So you mean the tories have not changed at all?
Well there is a shock.
It should be noted of course that it isn’t party policy as of yet. Just one of IDS’s silly suggestions which deserves to be chucked out.
#2
Really? I thought marriage allowances were Tory policy.
As far as I’m aware there’s plans to put marriage into the tax system, and this was one of the measures. (If this is official party policy link pls!)
I can’t really get my head round the idea that it’s possible to afford a family without both people working.
And does this work the other way around or is a female breadwinner completely inconceivable (or is that just the way you’ve written this)?
I’d be surprised if it didn’t go both ways Kate, I just did this example as thats how its been mainly reported.
This policy completely fails to target the kind of people it is supposed to target
Really? This policy seems to me to target families where the either the wife or husband wants to be a full-time parent.

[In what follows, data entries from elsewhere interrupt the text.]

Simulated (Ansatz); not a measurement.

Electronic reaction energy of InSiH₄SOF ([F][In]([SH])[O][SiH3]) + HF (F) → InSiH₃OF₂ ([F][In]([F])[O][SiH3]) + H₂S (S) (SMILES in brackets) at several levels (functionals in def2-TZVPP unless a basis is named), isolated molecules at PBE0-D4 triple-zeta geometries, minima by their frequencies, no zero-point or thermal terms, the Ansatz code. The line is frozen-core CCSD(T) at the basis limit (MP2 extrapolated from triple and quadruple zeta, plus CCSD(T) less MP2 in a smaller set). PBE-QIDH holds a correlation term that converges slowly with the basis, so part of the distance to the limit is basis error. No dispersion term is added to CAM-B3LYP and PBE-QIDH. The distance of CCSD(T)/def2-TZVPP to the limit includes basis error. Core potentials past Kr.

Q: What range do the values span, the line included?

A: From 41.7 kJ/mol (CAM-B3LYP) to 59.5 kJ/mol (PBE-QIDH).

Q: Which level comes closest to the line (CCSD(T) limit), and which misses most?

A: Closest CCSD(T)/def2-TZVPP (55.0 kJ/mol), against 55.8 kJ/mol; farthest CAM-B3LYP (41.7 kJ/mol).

I agree there should be some measure in order to ensure those who earn in the 40% band don’t doubly benefit from this change (£6,035 x 20% ought to be the maximum saving – and you could get this by adjusting the rate at which the 40% band kicks in).
If you make this adjustment then it actually becomes a progressive change – take for example a (one working parent) family where the one salary is ~£32,000. The current post-tax income is ~£24,000. The ~£1,200 tax break gives them an extra 5% on post-tax income. A family where the single salary is ~£20,000 would see their post-tax income rise by just over 7.5%, from ~£15,725 to ~£16,925.
Decent blog but why use the mean average?
“Another way of measuring it is “median” gross annual earnings. According to ASHE, this was the more modest figure of £20,801, across all employee jobs. If you are earning that sum a year, you are “Mr or Mrs [or Ms] Mid-Point” – precisely half the surveyed working population earns less than you and half more. For just full-time employees, the median rises to £25,123.”
That’s considerably lower.
And of course, the poorest in society often work part time (as they are lone parents, and this is necessary to raise children – yes, I know that tax credits and CB change things here, but still).
But just to reiterate: median income is ONS-estimated at £20,801. 50% of the population make less than that.
I think, when that’s recalled and added to the analysis in the OP, tory’s plan’s failure to help the poor really does stand out.
8 – Paul, what failure? Did I not just show that, providing they put something in that evens out the ‘double gain’ that people who pay 40% tax will see, single worker families such that these tax changes are aimed at will benefit progressively from them (as above, the £20,000 earner sees a 7.5% increase in post-tax income compared to the £32,000 earner seeing only a 5% rise). Now, if they don’t put the 40% band correction in then I agree with you that it helps the rich rather than the poor, but as we don’t know the full detail of the proposal you can’t make too many assumptions.
All these figures have to be viewed as a percentage, otherwise the old saying about the poor paying more tax is completely false (I’d love someone to argue that someone earning £15,000 pays more tax in cash terms than someone earning £50,000).
Mark,
You could restrict a carried-across personal allowance so that it only offsets basic tax liability at 20%, but it still leaves the problem that any family where one partner works, even part-time, won’t benefit at all. I think this covers most families, certainly most poorer families.
But the point of this tax break isn’t to help two-working parent families – so the fact that it doesn’t should be no surprise to anyone.
The logic of it is “if you want to stay at home with your children rather than work, we will support you”. Of course you can disagree on whether that’s what we ought to do, but the idea is to allow one-working parent families to take advantage of the £12,000-combined personal allowance that two-working parent families get. Is it really a fair tax system that taxes two families with the same income different amounts just because one family has only one worker?